While Standard Chartered Plc (STAN)’s chief executive officer for Africa, Diana Layfield, said this week that the violence won’t halt the bank’s expansion plans, industries such as tourism are already feeling the impact, Makhtar Diop, the World Bank’s vice president for Africa Region, said at the African Development Bank’s annual meeting in the Rwandan capital, Kigali.
“Conflicts in Africa are having an impact on investment in some countries, particularly in the tourism sector,” Diop said in an interview during the AfDB meeting, which ends today. “These events are slowing down economic growth, with infrastructure being destroyed and people being displaced.”
Tourist arrivals in Kenya fell by almost a fifth last year as the country was hit by a series of bombings, including an assault by the Somali militant group al-Shabaab on the Westgate Mall in Nairobi that killed at least 67 people. Tourism is Kenya’s second-biggest source of foreign currency.
About 90 people were killed in bombings in the Nigerian capital, Abuja, on April 14 and May 1 that were claimed by Boko Haram, the Islamist group that kidnapped more than 200 schoolgirls last month. Kenya’s capital, Nairobi, was rocked by two attacks this month in which at least 15 people died.

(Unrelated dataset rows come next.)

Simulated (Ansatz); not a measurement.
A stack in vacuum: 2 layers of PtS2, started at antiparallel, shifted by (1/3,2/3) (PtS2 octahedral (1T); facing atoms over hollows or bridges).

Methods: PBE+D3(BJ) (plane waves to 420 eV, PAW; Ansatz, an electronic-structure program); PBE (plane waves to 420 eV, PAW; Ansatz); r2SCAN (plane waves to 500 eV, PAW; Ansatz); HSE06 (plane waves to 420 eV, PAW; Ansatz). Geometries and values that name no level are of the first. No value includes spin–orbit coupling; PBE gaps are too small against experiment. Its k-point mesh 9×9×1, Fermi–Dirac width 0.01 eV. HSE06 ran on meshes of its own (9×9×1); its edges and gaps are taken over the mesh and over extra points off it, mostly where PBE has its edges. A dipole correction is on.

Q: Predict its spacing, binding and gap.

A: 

While retail investors factor in increased political risks, there seems to be no change in appetite from companies with long-term commitments in industries such as infrastructure, Alastair Herbertson, an investment specialist at Cape Town-based Investec Asset Management, said on May 21.
Standard Chartered is planning to open 13 new branches in Nigeria, Ghana, Kenya and Zambia this year, Layfield said in an interview.
“Our belief in the medium-term and long-term prospects of those economies isn’t diminished,” she said. “We still remain incredibly focused on growing our presence in both Nigeria and Kenya.”
Companies looking to make their first commitments in Africa may be particularly sensitive to the violence, said Stuart Culverhouse, chief economist of Exotix Partners LLP in London, said on May 21.
“For new investors that have never looked at Africa before, this probably just reinforces their prejudices,” Culverhouse said. “I think countries have to work so much harder to keep that international interest alive.”
Lingering tensions and political instability “could affect investors’ willingness to undertake planned projects” in Africa, the AfDB said in its African Economic Outlook released this week.
The Nigerian government said in an e-mailed statement President Goodluck Jonathan will meet other heads of state in Pretoria for discussions on combating terrorism in Africa before the inauguration of South African President Jacob Zuma tomorrow.
While the security problems in Nigeria and Kenya are still relatively contained, there’s concern they will spread, Andrew Alli, chief executive officer of Africa Finance Corp., said in an interview yesterday.
“It’s extremely worrying, the levels of increasing violence on the continent,” Alli said.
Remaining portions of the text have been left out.